There’s nothing quite as upsetting or challenging as a child making a racist comment. Sometimes it’s a seemingly innocuous comment, a they-didn’t-know-better kind of comment, and other times it is a deep, hurtful comment meant to tear another person down. Both are challenging to manage correctly.

When a child makes a racist comment, there are a few questions we need to ask ourselves:

1) Do they know that the comment is racist?

2) Where did the comment come from?

Let’s look at the first question. Do they know that the comment is racist?

One Momentous School teacher shared her experience at a previous school where she worked with predominately first generation Americans and newcomers from majority Spanish speaking countries. One day the class was reading a book that featured a Japanese-American boy. A student looked at the picture and said, “Chinito” which refers to a Chinese person. The teacher took a moment to evaluate the situation and asked herself, “Does he realize that this character is not Chinese, but rather Japanese?”

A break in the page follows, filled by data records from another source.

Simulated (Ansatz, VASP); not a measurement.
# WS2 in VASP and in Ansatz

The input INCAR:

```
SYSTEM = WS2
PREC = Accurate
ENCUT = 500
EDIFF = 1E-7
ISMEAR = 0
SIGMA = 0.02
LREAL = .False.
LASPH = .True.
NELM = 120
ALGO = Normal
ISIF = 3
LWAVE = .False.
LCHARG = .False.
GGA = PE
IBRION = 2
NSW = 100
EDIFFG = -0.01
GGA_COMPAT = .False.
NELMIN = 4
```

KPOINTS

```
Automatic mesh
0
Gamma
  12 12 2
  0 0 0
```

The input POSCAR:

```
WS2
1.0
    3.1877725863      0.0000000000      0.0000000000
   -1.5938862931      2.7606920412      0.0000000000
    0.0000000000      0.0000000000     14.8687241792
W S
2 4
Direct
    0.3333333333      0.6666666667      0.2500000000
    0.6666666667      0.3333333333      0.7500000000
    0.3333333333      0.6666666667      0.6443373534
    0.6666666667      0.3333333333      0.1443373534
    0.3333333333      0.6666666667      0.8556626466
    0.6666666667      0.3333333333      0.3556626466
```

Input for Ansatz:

So she made a point to tell the class, “This character is Japanese-American.” Later, when the students were working independently, she approached the student and asked him why he had used the term “Chinito”. He told her that his parents used the term to describe Asian people in general. She asked him how he would feel if she called him “Mexican” (he was Guatemalan). He responded that he wouldn’t like that because he’s not Mexican. She said a lightbulb went off in his head as he realized the connection.

Many times, children repeat what they hear without necessarily knowing that it’s offensive. In these cases, the appropriate response is to foster awareness without shaming. Simply alerting the child to the nature of the offense without making them feel bad is often enough to prevent them from making similar comments in the future.

Now let’s consider the second question: Where did the comment come from?

This may seem obvious, but children only know what they learn from the world around them. Many adults have the opportunity to go out in the world and hear a diversity of thoughts, read and learn different perspectives, meet people with different opinions, and evaluate and formulate their own thoughts. But children don’t have that capacity, yet. All they know is what they are taught from those around them. If they hear racist comments at home or in their community, they may not have the ability to evaluate the comments and identify them as racist. They may just take them at face value and believe that they are fine things to say.

This can be a very tricky issue to handle. Teachers do not have the ability to control the environment that a child goes home to. They can’t control what kids see on TV or hear from politicians or celebrities.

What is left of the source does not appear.